In the last two newsletters, I broke down the foundation of my income portfolio, the positions that anchor stability and set the tone.
This issue covers the remaining ETFs I hold, why they exist, and how they support the overall income strategy.
Same rules as before:
This isn’t about copying positions.
It’s about understanding the role each one plays.
BIGY.TO — Global Income With a Growth Tilt
Shares held: 120.0727 (DRIP quietly at work)
Role: Global income + long-term growth balance
BIGY plays a different role than most of the income ETFs in my portfolio.
While many of my holdings focus on Canada or North America, BIGY adds global exposure, which helps diversify where my income actually comes from.

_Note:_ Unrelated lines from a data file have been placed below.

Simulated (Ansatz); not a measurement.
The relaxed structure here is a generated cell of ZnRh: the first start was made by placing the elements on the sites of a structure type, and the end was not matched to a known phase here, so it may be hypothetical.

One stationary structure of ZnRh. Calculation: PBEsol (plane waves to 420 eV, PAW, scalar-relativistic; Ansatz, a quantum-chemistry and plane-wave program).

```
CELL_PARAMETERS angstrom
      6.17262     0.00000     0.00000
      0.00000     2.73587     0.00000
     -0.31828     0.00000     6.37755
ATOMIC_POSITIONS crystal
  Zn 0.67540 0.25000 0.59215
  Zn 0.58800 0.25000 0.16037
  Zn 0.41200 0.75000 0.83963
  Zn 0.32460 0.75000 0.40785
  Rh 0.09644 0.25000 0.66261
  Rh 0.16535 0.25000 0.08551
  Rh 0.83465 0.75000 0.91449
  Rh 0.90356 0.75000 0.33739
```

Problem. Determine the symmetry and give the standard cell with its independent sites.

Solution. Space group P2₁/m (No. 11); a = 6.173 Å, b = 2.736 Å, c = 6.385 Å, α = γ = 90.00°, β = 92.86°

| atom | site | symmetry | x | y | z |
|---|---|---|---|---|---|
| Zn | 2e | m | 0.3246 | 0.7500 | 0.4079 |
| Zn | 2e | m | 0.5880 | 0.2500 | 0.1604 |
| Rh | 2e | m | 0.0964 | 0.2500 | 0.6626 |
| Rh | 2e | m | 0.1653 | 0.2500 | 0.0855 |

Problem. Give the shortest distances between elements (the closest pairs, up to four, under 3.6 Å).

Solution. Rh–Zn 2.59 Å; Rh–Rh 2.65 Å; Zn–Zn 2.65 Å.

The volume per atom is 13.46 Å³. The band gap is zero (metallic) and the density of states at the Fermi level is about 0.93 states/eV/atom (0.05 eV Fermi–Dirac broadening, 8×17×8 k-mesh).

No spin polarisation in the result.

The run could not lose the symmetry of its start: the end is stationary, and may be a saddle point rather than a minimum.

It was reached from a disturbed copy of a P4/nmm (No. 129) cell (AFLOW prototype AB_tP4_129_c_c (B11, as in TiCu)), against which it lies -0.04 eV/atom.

At its core, BIGY is designed to generate income while maintaining exposure to global equity markets. It’s not about squeezing out the highest yield it’s about balancing cash flow today with participation in long-term growth across different regions and economies.
I hold BIGY because:
It reduces home-country bias
It spreads income across global companies
It balances income and growth in one position
This isn’t my highest-paying ETF, and that’s intentional. Not every holding needs to maximize yield. Some exist to make the overall portfolio stronger and more resilient.
DRIP is enabled, so every distribution automatically buys more shares. Over time, that turns global income into more ownership without me needing to intervene.
BIGY is my let it “work” position.
It doesn’t demand attention, but it quietly supports the long-term health of the entire income strategy.
Also pays Distributions Bi-weekly instead of Monthly
SDAY.TO — Tactical Income
Shares held: 148.8796
Role: Adaptive / tactical income
SDAY is built to adjust based on market conditions.
At its core, SDAY uses a tactical approach to income generation, aiming to adapt rather than stay locked into a single market outcome.
I hold it because:
It adds flexibility to the portfolio
It isn’t dependent on one strategy working all the time
It provides income while adjusting to changing conditions
This is a supporting position not a core anchor but it adds an extra layer of balance when markets shift.
VDY.TO — Traditional Dividend Income
Shares held: 154.6732
Role: Canadian dividend income
VDY is one of the more traditional income ETFs I own.
At its core, VDY holds high-quality Canadian dividend-paying companies, focusing on reliable payouts from established businesses.
I hold it because:
It provides straightforward dividend income
It adds exposure to Canadian blue-chip companies
It balances out more complex income strategies
This is simple, boring income — and there’s real value in that.
HYLD.TO — Enhanced Yield
Shares held: 345.2968 (DRIP quietly compounding)
Role: Enhanced income
HYLD is designed to push portfolio income higher.
At its core, HYLD uses a diversified income strategy to enhance yield, spreading exposure across multiple assets rather than relying on a single sector or outcome.
I hold it because:
It meaningfully boosts monthly cash flow
It diversifies income sources
It complements lower-volatility holdings
This position helps smooth income across the portfolio while DRIP keeps the compounding working in the background.
How these fit into the bigger picture
These ETFs aren’t meant to stand alone.
They support the foundation by:
Diversifying income sources
Adding global and tactical exposure
Reducing reliance on any single strategy
Between all parts of the portfolio, the goal stays the same:
Steady income, Controlled risk, and a structure I can stick with through full market cycles.
Closing thought
Income investing, for me, isn’t about finding the perfect ETF.
It’s about building a system that:
Pays consistently
Compounds quietly through DRIP
Lets me stay invested when emotions would otherwise interfere
Steady beats exciting especially over time.
This is simply how I invest. It fits my temperament, but everyone’s situation is different.